I have to declare an interest before I start. I am a Birmingham City fan and a big fan of their ex manager Chris Hughton.

In a sport full of unsavoury characters with seemingly very little morals Chris Hughton has the respect of all in the game.

I was surprised to see him on trial in Solihull Magistrates Court yesterday.

He was charged with failing to disclose drivers details. The procedure for this is that when a vehicle is caught speeding the registered keeper is sent a notice of intended prosecution.

At this stage there is no evidence of who was driving, simply that a car bearing that number plate activated a speed camera.

In order to prosecute someone the police need to know who was driving the car. Hence the notice of intended prosecution and the request for drivers details. These are technically 2 different forms but are often combined in the same notice.

I came into court late whilst waiting for my case to get on so I do not know all of the facts. These are what I have been able to glean. I am pretty certain of them but apologies if anything is incorrect.

It appears that Chris wasn’t the registered keeper of the car (I would have been surprised if he was). It was probably a company car on lease from a finance company.

The request for drivers details goes to the registered keeper (probably the finance company) they then have to return the form saying who was driving. They will nominate the company (Birmingham City FC) who will then be sent a similar form. There is a 14 day time limit to serve this notice. The purpose of this is to allow drivers the chance to remember who was driving. The first notice has to be sent within 14 days. As long as the Registered Keeper gets it within 14 days the time limit has been complied with.

No doubt the Company secretary at Birmingham City will have received the notice and request, checked the records and nominated Chris Hughton. They cannot send the form to him, it has to go back to the police again who will again issue a further request. This time to Chris Hughton. By now a couple of months may have passed. Bear in mind the chain is – Police to Registered Keeper, registered keeper back to police, police to BCFC, BCFC to police, police to Chris Hughton.

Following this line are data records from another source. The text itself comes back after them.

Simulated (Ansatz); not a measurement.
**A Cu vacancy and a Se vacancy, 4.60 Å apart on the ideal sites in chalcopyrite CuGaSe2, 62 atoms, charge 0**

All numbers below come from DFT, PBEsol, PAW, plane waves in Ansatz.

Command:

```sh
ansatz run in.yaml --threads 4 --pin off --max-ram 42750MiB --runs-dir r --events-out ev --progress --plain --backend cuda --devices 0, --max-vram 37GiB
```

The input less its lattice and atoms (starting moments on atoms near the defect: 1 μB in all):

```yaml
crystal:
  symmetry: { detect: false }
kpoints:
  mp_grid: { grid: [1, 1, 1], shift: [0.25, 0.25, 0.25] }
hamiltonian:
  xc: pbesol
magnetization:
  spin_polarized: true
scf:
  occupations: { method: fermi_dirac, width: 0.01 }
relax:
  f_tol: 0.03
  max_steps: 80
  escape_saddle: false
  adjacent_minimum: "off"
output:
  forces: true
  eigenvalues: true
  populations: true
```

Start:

Now some months later Chris Hughton is being asked who was driving the car on that day. It appears he made enquiries and discovered that he was away in Barnsley that day, it was a Tuesday night and we won 3-1 😉 So he knows it was not him, he went on the club coach. The car was at home. It appears at court he gave evidence to say that 5 people regularly drive that car but he was unable to say who was driving it that day.

The duty to disclose differs depending upon whether you are the registered keeper or a nominated person. As a nominated person Chris Hughton had to “give any information which it is in his power to give and may lead to identification of the driver.”

He no doubt asked everyone whether they were driving and no one could remember. I understand that he was in constant contact with the police and told them that he was not able to name the driver.

He was prosecuted and convicted. The Magistrates said that they believed everything he said but that he did not give all the information that was within his power. Simply put, he did not name everyone who may have been driving. If he had given the police the names of all those who may have been driving he would probably have been acquitted.

As it was he was left carrying the can for something that wasn’t his fault. He got 6 points instead of the 3 the driver would have got and a £1000 fine plus £600 costs.

If he had asked for my advice in the beginning I would have advised him to list all the people who it might have been.

It does beggar the question, when he wrote to the police saying “it definitely wasn’t me but I don’t know who it was” why the police didn’t advise him to name all possible drivers?

 

West Mercia Police Get it Wrong in Fail to Disclose Drivers Details Case.

 

Had a very interesting case in court this week.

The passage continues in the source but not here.